Summarized by Rosemary Pollock
LDS Theater founder and artist honored for starring roles
By Ivan M. Lincoln: Deseret News theater editor
LDS Church member Ruth Hale was the recipient of the "Utah Governor's
Mansion Artist Award" when she was honored Tuesday evening. The
ninety-one-year-old actress and artist was presented the awards by Utah
Governor, Mike Leavitt in the Gold Room of the Capitol. Hale received a
standing ovation. He said, "she may have added more to theatre than any
other living Utahn."
In addition, an Artist Award was presented to Nancy Lund. Leavitt
said, "the fruit of your brush is our treasure." With many of her
paintings on display throughout the evening, Lund has previously had
exhibits in the United States, Japan and Europe. She is also known
widely for her hand-painted china plaques.
In the l999-2000 award series, musician Kurt Bestor, cinematographer
Reed Smoot, singer Diana Walker and visual artist Mary Black will be the
next Artist Award recipients.
The evening's program included musical selections by performers from
the Hale Center Theater in Orem. Brief scenes from two of Ruth and
Nathan Hales's nearly 80 original plays were included. Hales wrote a
play about Nauvoo when she and her husband served a mission there for
the Church of Jesus Christ of Latter-day Saints.
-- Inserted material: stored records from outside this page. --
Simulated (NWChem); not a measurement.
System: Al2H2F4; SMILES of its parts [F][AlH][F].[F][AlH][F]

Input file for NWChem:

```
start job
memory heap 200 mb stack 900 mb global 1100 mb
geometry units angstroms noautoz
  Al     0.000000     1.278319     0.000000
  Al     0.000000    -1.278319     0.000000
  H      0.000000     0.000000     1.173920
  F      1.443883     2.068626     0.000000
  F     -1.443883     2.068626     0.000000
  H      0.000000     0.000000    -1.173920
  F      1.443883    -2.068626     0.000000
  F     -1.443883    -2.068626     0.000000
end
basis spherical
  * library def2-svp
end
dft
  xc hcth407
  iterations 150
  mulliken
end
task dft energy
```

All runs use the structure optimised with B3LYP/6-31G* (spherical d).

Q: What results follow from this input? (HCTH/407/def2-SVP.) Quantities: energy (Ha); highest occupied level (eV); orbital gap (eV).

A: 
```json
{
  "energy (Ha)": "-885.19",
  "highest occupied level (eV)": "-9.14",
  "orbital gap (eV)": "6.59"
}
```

Hale gave a brief recounting of her life, from growing up on a farm in
Granger to founding the first Hale theater, the Glendale Centre theatre
more than 50 years ago, to the modern state-of-the-art Hale Centre
Theatre in West Valley City.
"I wouldn't care if I died on stage," quipped the beloved theater
matriarch. "The cast might have a problem, but they could ad lib around
it." Hale told stories of the early days in Los Angeles, when she and
her late husband moved there during World War II. One of the plays they
wrote caught the interest of a Hollywood producer. He hired Loraine Day
and an up-coming, unknown actor by the name of Gregory Peck. "Never
heard of him," Ruth told the producer. The project was abandoned when
a couple of weeks later the producer died of a heart attack.